WASECA, Minn. (KMSP) - For nearly 10 weeks, a handful of puppies with a purpose have been trained by prisoners.
Now they're back in the Twin Cities, where they'll eventually become assistance dogs for people with disabilities.
"I already texted my husband. I said 'when I get home, we're going to eat in the backyard. Let the puppy run around. Maybe get some sleep tonight," volunteer Amy O'Keefe said.
For the last couple of months, these Labrador Retrievers have been at a prison in Waseca getting weaned from their mothers and learning to live on their own.
Now they're meeting the volunteers they'll be living with for the next 10 weeks, and the pint-sized parolees are lapping it up.
"You are mostly working on crate training, leash walking, manners, the basic foundations of training and then i work on sitting not destroying things," O'Keefe said.
When the dogs get a little older, they'll return to one of five prisons in Minnesota and Wisconsin for more intense training to become service dogs for people with disabilities.
Can Do Canines says it uses prisoners to train the puppies because they have time on their hands and its free of charge but the inmates get something out of the experience too.
"Their lives are pretty empty so having these dogs or puppies in their lives really improves the quality of their lives and pays back some of what they've taken from society," Can Do Canines founder and Executive Director Alan Peters said.

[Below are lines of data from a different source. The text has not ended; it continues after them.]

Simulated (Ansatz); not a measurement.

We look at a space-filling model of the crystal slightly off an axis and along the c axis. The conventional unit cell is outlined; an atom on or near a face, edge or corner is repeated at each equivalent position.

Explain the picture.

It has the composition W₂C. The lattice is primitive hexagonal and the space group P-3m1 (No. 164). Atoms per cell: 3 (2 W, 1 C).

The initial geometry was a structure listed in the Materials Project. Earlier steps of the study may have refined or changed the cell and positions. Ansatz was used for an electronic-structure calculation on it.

At least for the ride home, Amy O'Keefe's temporary houseguest, Uma, is back in lock-up.
But O'Keefe is excited for them to become partners in crime.
"It's a really selfish way to be unselfish because I get this really cute dog who then changes someone's life," O'Keefe said.
Can Do Canines says it costs about $25,000 to fully train each assistance dog. Their training usually continues until they are 16 to 18 months old before they are placed permanently.